On Saturday, November 19, 2016 at 10:23:02 AM UTC+2, Stephan Merz wrote:

your claim that all of the three specifications admit the same single behavior is true only because you ignore stuttering...

Oh! Of course!

You can force the equivalence of the specifications by adding the conjunct⬦(t > 100)and this observation shows that liveness conditions may sometimes constrain the safety part of the specifications. Such specifications are known as "not machine-closed" [1], and are hard to reason about. (You'd have to prove the invariant ☐(x=t), but this requires temporal logic reasoning since you must appeal to the liveness condition to show that the execution would be blocked when t hits 100.)

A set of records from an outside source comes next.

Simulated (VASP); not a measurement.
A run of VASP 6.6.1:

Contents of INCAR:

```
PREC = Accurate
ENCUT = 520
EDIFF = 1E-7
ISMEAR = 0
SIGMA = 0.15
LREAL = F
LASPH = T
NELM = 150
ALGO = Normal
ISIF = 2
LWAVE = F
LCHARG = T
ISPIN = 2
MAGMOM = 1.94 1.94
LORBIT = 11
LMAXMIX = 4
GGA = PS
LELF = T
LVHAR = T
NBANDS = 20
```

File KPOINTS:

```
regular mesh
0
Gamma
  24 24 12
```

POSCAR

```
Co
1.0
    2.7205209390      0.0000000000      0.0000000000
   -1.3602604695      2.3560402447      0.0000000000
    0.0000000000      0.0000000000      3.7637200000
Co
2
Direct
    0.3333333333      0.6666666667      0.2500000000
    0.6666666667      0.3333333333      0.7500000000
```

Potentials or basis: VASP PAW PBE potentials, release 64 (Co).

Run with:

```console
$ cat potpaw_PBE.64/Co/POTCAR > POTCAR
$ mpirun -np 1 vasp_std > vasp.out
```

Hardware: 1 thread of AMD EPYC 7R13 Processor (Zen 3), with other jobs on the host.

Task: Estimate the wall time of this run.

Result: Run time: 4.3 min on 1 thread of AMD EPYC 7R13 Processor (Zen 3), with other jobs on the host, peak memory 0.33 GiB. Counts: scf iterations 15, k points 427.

Ah, so does machine closure in addition to stuttering invariance place constraints on internal nondeterminism? My cursory reading of machine closure made me believe that in order for it to be violated, the liveness requirement would need to explicitly contain "safety subformulas", but I guess this is an example where this is not the case.

The standard form of TLA+ specifications where liveness conditions are conjunctions of (weak or strong) fairness conditions on sub-actions of the specification (essentially, disjuncts of the next-state relation) ensures that specifications are machine closed, and all safety properties can be proved just from the initial condition and the next-state relation.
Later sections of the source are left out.